23 Maximum sizes from Tijmensen (2000).

image024 Подпись: Concept 1 2 Подпись: 6

uncertainty range, one should be careful in ranking the concepts. Methanol 4 and 6 perform somewhat better than the other concepts due to an advantageous combination of lower investment costs and higher efficiency. The lowest methanol production price is found for concepts using the BCL gasifier, having lower investment costs. The combination of an expensive oxygen fired-IGT gasifier

with a combined cycle seems generally unfavorable, since the efficiency gain is small compared to the high investment.
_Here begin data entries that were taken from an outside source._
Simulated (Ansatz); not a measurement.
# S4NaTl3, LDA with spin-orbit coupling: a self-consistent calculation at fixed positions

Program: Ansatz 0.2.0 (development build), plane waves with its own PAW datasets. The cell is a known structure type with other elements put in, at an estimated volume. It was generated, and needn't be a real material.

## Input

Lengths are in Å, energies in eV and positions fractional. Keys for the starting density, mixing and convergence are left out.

Investment redemption accounts for 42-76% of the annual costs and is influ­enced by the unit investment costs, the interest rate and the plant scale. The build­up of the total investment for all concepts is depicted in Figure 2.8. It can be seen that the costs for the gasification system (including oxygen production), synthesis gas processing and power generation generally make up the larger part of the investment. For autothermal reforming higher investment costs (Oonk et al. 1997) would increase the methanol price from considered concepts by about 1.5 US$/GJ. Developments in gasification and reforming technology are impor­tant to decrease the investments. On the longer term, capital costs may reduce due to technological learning: a combination of lower specific component costs and overall learning. A third plant built may be 15% cheaper leading to an 8-15% product cost reduction.

The interest rate has a large influence on the methanol production costs. At a rate of 5% methanol production costs decrease with about 20% to 7.2-9.0 US$/GJ. At a high-interest rate (15%), methanol production costs become 9.9-14 US$/GJ. Going to 1000 and 2000 MWth scales, the methanol production costs reach cost levels as low as 7.1-9.5 US$/GJ.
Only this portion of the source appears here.